He had no idea why his national finance chairman has been funneling payments to his ex-mistress, and he was apparently never tempted to pick up the phone to ask. His 2 a.m. visit with the woman, Rielle Hunter, at a Beverly Hills hotel last month was a secret mission to keep her from going public about their liaison, the briefness and meaninglessness of which cannot be stressed too often. And he has no idea what baby that was in The National Enquirer picture. …

If Edwards’s political career is toast, it will be because he has always seemed to be less than a sum of his parts: the position papers, the “Two Americas,” the photogenic grin, the supersmart wife. The only piece of the package that consistently disappointed was the man himself. He wasn’t a very good running mate for John Kerry, and as a presidential candidate, he always struck me as being about 2 inches deep.

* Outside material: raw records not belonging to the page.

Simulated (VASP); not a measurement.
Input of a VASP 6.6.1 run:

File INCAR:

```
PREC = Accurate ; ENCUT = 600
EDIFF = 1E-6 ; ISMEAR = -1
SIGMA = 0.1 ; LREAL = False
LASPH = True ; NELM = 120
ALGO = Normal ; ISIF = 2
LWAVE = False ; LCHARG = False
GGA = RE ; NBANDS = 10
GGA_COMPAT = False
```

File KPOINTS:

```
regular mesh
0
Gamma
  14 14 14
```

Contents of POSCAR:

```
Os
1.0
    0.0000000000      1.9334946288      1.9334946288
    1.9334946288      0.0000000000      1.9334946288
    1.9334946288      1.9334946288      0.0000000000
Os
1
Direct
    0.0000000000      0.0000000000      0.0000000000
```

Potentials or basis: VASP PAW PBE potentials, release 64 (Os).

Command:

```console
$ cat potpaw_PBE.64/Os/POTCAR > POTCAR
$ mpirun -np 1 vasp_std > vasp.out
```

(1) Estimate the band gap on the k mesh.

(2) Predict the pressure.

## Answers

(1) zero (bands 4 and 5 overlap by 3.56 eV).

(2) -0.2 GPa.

Perhaps a better way of expressing this is that Edwards was never a good candidate for high office for many reasons.  Rather than the Hunter affair ruining him, it revealed him.  The man called Silky Pony by his detractors, Collins admits, more or less earned that monicker with his lack of depth.  

A better man could rise from the ashes, such as a Gary Hart.  But a better man wouldn’t have put himself in this particular position, and reacted so poorly to it.

Update II: Originally, I wrote that Hart had been exposed in the 1984 cycle, which is incorrect.  Several people e-mailed and commented correctly that Hart’s affair came to light in 1987, when he was expected to ascend to the nomination easily, until his candidacy sunk over the Monkey Business story.  I regret the error.